Reality: The act reinstates the coordination theory initially formulated in Buckley as part of its definition of independent expenditures. Under this approach, a campaign expenditure by a person coordinated with a candidate constitutes a contribution to the candidate and is subject to federal contribution limits. The FEC recently adopted a much narrower definition of coordination that in practice excludes most coordinated spending and, therefore, opens the door to widespread evasion of the law. Buckley allows a more encompassing definition, one that prevents contribution limits from being rendered utterly meaningless without in any way constraining routine conversations. Congress has merely instructed the FEC to try again. Nothing unconstitutional about that. If the FEC uses the Supreme Court’s own “prearrangement or coordination” language in Buckley, it will meet Congress’s objective as well as the Court’s constitutional standards.
Myth No. 7: The ban on soft money damages the constitutionally protected right of association of political parties by restricting the sources of its funding for issue advocacy, legislative, and organizational activities and by putting it at a disadvantage relative to other groups.
Reality: Parties are different from interest groups. They exist to win elections and steer policymaking within government. Their most prominent members and actual or de facto leaders are incumbent politicians seeking reelection. Federal law and court rulings have long sanctioned limits on the size and source of contributions to political parties in the interest of preventing corruption or the appearance of corruption.
In Colorado Republican II, the Court upheld limits on party expenditures coordinated with candidates, recognizing that “political parties act as agents for spending on behalf of those who seek to produce obligated officeholders.” And Buckley stated that spending by candidates and political committees (including parties) is “by definition, campaign-related.” This means express advocacy is not required in candidate and political party ads for the financing of such ads to be subject to federal campaign finance laws.
All of these authorities support the new law’s requirement that in order to prevent the circumvention of existing contribution limits to candidates and party committees, national parties raise and spend only federal (hard money) funds.
Myth No. 8: The act’s regulation of state and local parties violates basic principles of federalism.

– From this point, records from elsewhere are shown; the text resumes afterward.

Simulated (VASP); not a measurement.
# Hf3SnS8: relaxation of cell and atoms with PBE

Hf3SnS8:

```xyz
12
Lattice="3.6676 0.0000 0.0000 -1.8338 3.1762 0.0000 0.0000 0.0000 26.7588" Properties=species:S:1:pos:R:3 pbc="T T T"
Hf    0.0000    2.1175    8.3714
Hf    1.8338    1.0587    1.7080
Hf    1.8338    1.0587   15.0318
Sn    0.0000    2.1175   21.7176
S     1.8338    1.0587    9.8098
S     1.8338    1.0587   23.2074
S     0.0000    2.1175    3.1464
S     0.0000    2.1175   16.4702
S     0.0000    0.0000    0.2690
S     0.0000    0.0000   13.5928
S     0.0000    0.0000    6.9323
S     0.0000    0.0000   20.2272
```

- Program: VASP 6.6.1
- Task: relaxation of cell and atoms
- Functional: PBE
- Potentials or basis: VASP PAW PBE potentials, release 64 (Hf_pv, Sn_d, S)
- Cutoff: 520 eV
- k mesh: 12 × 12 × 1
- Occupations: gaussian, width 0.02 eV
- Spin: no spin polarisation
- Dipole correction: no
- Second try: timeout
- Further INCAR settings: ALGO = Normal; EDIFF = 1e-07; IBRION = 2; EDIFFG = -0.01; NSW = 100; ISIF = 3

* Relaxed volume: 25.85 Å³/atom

Reality: The Constitution grants Congress broad authority to regulate the time, place, and manner of federal elections. Numerous court rulings have upheld regulations of federal elections that incidentally effect state and local elections. The evidence is overwhelming that state and local parties are now routinely used to circumvent federal contribution limits. The act is carefully written to regulate state and local money only when it is used for federal election activity. States are free to raise and spend money consistent with state, not federal, law when it is used exclusively in nonfederal election activity.
Myth No. 9: The ban on soft money will weaken political parties and, thereby, American democracy.
Reality: The real myth is that soft money has strengthened parties at all. Instead, it has been used largely to finance thinly disguised television attack ads that rarely even mention a political party. In fact, before the FEC invented soft money in 1978 and well before it became a major source of party funding, the national parties were gaining strength. There is no reason they cannot adapt well to a return to a hard-money world. The national parties raised more than $700 million in hard money in the 2000 cycle, far more than both hard- and soft-money totals in any cycle before 1996.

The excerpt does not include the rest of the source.